Somebody please answer this: How is it that the very same students who state clearly and loudly that my very presence in their lives is intrusive and overwhelming, that I should leave them alone, that I exist only to make their school day a miserable and work-laden experience, are the exact same students who are standing outside the bathroom door all expectant-like and awaiting the emergence of the hated Ms. Sheep?
Apparently, the time it takes for me to enter the restroom, relieve the pressure that has been building in my middle aged bladder for nigh on three hours and wash my hands in order that the children not be exposed to grown up pee-pee germs is enough to cause severe separation anxiety in the average fifth and sixth grader. I find this to be somewhat "oppressive." It is enough to make a Sheep want to throw up her hands and shout in a voice tinged with shrill hysteria:
I am not your mother!!!
I didn't. I wanted to. But I didn't. I clenched my teeth, smiled benevolently (or maniacally depending on your perspective) and set about meeting their needs.

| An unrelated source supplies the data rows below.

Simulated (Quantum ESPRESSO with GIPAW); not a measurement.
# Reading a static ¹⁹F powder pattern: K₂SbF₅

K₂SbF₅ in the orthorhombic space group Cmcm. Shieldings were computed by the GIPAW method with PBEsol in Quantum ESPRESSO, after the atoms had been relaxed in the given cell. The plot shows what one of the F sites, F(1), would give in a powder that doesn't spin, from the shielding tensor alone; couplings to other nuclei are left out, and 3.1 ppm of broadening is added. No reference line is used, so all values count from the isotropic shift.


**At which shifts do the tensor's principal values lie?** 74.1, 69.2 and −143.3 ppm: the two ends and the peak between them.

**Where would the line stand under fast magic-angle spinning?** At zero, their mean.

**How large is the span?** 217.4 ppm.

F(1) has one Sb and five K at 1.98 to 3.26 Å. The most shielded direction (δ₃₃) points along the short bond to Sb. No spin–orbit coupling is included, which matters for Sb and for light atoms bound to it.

School vacation can't come fast enough.
I'm all about the kidlets. I'm a giver of knowledge. I nurture the young minds of this great land with all the devotion of a master gardener tending the sweet rosebuds. But, hand to God, I don't know how you Mommies and Daddies do it. When do you make numbers 1 and 2? Do you have to wait until they are asleep? Or until they go to college? No wonder you all look so "strained." Hats off to you, parents. I just couldn't do it...I'll stick to mothering my cats.
No knitting of import will be done this evening in my child-free home. I put in a few hours at job #2 after my teaching day and, despite the cancellation of the parenting education session, there was still a need to put more time into the accursed program I am currently developing for the agency. The draft we finished last week made it up to the board meeting but remains "on the table" as they didn't get much of a chance to look at it. The lower level higher ups (for lack of a better title) are very pleased, though. So it looks like the whole thing will be a "go." And, predictably, there is more work to do on this thing that has begun to consume my life in not such a good way. Word of warning: use care when showing competence. People start to "expect" stuff. Expectations give me the hives...
And interfere with my using the restroom in a timely and unconstrained fashion. The countdown to the holiday vacation has begun in earnest.
SA
Day 146: Giving to makers
5 years ago
13 comments:
mies don't get to go to the bathroom unaccompanied for at least 4 years - and counting...
Mommies
Don't your kitties follow you into the bathroom? I have one in particular who follows me in and gets up on the sink and reaches over purring and reaching her head for me. It's very distracting! The others like to run into the bathroom before I shut the door and then they start crying and scratching to get out while I'm "busy" - also very distracting!
You mean you go to the potty alone? In there, all by yourself? ......................What a concept!
I now understand why the people who had this house before us have a lock on the toilet area of the master bathroom but not the bathroom itself. It never made sense until now... :)
You're almost there! Keep going!
It is rather annoying not to have any "private time." My daughter talks to me through the door, my husband talks to me through the door, and my dog pushes her way into the bathroom if the door's not shut tightly.
Ditto with the cats. I had four of five in there at once. It's a small bathroom. I looked at the herd and said "Do I come in and stare at YOU when you are using the litterbox?" Funny. They all turned around and left.
Privacy? I did better with my kid then I ever have with the dogs and cats who stand outside the door beating on it to be let in.
I haven't been to the bathroom alone since 1986 when we got our first dog. Since then there's been a dog or kid banging or scratching on the door. After a while you start to not notice until you realize no one is outside the door and wonder what they are getting into!
Karen
http://nothingbutknit.blog-city.com/
LOL! I used to go to the bathroom with my son strapped to me in a sling. That was for TWO YEARS.
And even to a 7yo, there seems to be no such thing as a closed door.
Not that my old-as-the-hills (but a year younger than I am) partner is any better....
Too funny...and too familiar! How many more days until school vacation? One? Two? My kids are done at 3:30 tomorrow. Not that I'm counting or anything...
:)
I always have at least one small person sitting on the bathroom floor with me...usually emptying the trash can out all over the place.
There is something about bathrooms and phones - all creatures, be they cats, dogs, or kids - seem to have this innate knowledge. You're trapped, you can't go anywhere, and they ALL. MUST. BE. THERE. My bathroom used to be a kid- & pet-free zone, but none of them are buying it now. There's nothing quite like peeing with an audience of 1 kid, 3 cats and 3 dogs. It's like a freaking auditorium! It's a good thing I'm not shy!